Getting users on the platform has been a snowball
effect. One estimate from eMarketer says Venmo
has attracted twenty seven point four million
people.
Each user begets other new users and becomes more
engaged over time.
Profitability. What will that take?
Venmo's most now one of the largest mobile apps in
the world by dollar volume I think in the U.S.
you'd put his top two or top three.
And so you know we're really focused on you know
the growth in the market share that we're
capturing and making sure we have modernization
and line of sight to profitability but not
necessarily trying to get to profits today.
We want to make sure we go capture that market.
Bottom line Venmo's still not breaking even and it
won't be for a while.
So part of its appeal is that it's free which has
attracted a ton millennials.
But how do they plan to make money eventually.
The company does charge for certain events.
If you want to use a credit card instead of a
debit card on Venmo it's a 3 percent fee.
And if you want money in your account faster than
the typical one to two day wait you could pay for
that too.
The company also partners with Uber, Chipotle,
GrubHub and others and makes money off of those
partnerships.
The primary way that we make money on Venmo is
really by merchants paying us for the acceptance
of them which is the same way that PayPal makes
money, you know merchants that choose to accept
Venmo you know they pay us a small fee to accept
payment from a Venmo user.
Venmo is not a bank though.
Paypal has money transmitter licenses.
The money in your account is actually held at a
partner bank.
It's a common setup for fintech companies that
don't have a bank charter.
The tech company handles the front end and it may
appear as though the money is sitting in an
account on your phone.
But it's really not the partner bank is the one
holding that money.
It all means that money you keep on
Venmo's platform is not insured by the federal
government – like it would be in a standard
checking or savings account.
I mean no aspirations at all to become a bank.
It's not the business that we're in.
We're partnering with major financial
institutions that hold that money for us.
Wells Fargo is a major partner for us on that but
we work with a number of them.
They're not paying you interest when you keep your
money there.
They're also not lending it out like a bank can
but they're making a little bit of money.

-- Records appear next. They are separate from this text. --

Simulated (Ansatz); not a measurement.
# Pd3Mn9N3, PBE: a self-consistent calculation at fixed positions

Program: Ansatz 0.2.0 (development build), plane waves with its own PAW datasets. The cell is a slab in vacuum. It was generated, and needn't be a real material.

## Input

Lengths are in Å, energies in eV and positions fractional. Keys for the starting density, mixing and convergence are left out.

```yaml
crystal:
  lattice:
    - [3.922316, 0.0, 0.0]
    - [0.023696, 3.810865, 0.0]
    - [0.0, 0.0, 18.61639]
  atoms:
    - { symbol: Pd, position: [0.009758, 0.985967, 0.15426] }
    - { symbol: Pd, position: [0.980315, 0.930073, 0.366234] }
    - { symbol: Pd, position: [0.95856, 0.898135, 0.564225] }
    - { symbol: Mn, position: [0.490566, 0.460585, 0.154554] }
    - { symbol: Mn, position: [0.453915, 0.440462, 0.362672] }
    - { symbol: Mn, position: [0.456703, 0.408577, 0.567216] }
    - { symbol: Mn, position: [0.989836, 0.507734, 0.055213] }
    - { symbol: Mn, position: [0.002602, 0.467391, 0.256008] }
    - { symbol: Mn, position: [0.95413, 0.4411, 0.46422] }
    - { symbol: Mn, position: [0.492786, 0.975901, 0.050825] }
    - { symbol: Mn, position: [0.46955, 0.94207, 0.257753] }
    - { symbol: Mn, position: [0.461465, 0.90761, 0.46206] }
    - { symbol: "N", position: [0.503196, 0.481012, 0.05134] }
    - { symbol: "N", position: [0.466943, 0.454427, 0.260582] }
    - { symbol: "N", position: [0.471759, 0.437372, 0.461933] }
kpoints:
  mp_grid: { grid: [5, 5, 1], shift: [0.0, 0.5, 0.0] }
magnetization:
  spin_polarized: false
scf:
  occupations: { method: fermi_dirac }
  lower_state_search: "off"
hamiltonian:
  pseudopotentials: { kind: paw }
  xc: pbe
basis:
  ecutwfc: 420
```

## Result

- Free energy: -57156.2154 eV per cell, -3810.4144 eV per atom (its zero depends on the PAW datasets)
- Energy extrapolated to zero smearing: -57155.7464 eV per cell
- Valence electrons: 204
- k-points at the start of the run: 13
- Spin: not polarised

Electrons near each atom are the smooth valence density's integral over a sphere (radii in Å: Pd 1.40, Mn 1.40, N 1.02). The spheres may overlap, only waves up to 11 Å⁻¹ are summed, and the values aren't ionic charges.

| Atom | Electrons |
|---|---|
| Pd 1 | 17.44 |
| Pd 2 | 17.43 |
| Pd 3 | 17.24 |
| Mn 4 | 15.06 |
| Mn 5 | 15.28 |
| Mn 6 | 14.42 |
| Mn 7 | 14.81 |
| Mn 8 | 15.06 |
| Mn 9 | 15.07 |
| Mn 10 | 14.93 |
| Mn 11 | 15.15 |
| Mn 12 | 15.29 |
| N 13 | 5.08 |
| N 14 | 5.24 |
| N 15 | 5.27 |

Would you guys ever invest that money?
Separate from Venmo if you look across PayPal we
will hold balances in some very safe investment
grade securities - think government treasuries or
things like that.
And so do you earn interest on that I assume?
A small amount.
Yes.
Got it.
But that small amount can really add up for a
company holding a boatload of cash, offering a
big moneymaking opportunity for Venmo.
So how does Venmo actually work?
You link your bank account type in someone's
number the dollar amount and send it but it's not
all that easy.
Think of it as a duck going across water.
It looks very smooth to the consumer but below is
their feet moving very quickly.
You send money to me Kate.
It shows up on my Venmo account real time but the
money is really not my bank account.
Could I go spend it.
No. Can I go to the A.T.M.
and use it.
No. So how Venmo works if I wanted to get it and
move it into my bank account.
Then I have to go into the traditional bank
system we call ACA or the Automated Clearinghouse
and that's when all the friction happens.
Just like our roads and bridges are broken our
payment infrastructure is old and broken.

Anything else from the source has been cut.